March 16th, 2021 – Reading time: 7 minutes
A plea for systematic innovation – Part II
In the first part of the systematic innovation series, I compared the fundamental motives of a company (efficiency and effectiveness) and the mode of action of creativity. The second part of the series illuminates the reasons why creativity dominates the innovation process even though it is in direct conflict with essential company interests and juxtaposes in-house innovation management and radical innovation management.
We interviewed Eric von Hippel and Sandro Kaulartz on their new approach to innovation using artificial intelligence and user innovations. Here you can watch the summary of the video (12:35).
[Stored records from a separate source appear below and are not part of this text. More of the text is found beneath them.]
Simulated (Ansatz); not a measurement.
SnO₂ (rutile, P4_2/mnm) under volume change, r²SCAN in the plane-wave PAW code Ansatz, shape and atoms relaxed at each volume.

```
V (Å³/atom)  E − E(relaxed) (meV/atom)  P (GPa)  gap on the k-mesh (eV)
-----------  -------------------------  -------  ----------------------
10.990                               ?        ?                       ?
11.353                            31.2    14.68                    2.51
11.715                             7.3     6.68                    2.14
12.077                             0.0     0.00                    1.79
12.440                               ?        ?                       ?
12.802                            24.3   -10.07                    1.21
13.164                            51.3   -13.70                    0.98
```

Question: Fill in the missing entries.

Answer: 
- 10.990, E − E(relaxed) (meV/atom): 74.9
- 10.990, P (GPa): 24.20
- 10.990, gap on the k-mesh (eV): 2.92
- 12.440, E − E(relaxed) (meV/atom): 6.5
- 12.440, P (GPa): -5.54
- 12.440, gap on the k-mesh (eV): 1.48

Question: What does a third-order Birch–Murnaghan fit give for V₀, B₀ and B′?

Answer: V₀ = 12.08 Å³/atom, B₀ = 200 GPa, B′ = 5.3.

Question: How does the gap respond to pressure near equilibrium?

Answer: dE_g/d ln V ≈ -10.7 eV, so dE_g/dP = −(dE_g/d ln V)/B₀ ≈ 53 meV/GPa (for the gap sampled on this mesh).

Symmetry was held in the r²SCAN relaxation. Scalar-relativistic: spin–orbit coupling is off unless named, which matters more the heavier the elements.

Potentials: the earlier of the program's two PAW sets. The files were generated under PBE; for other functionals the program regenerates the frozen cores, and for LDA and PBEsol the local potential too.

Why does the topic of creativity dominate?
Why does creativity dominate the innovation process even though it is in direct conflict with essential company interests? Several reasons speak for this.
- Myth and media hype: creativity is a dazzling term associated with great personalities and their genius. It is said to show itself in brainwaves, in creative moments and in revolutionary inventions. „Geniuses“ gain media attention and placing oneself there seems attractive. Genius and brainwaves are the subject of stories that attract media attention. It is therefore hardly surprising that many of these stories are invented afterwards.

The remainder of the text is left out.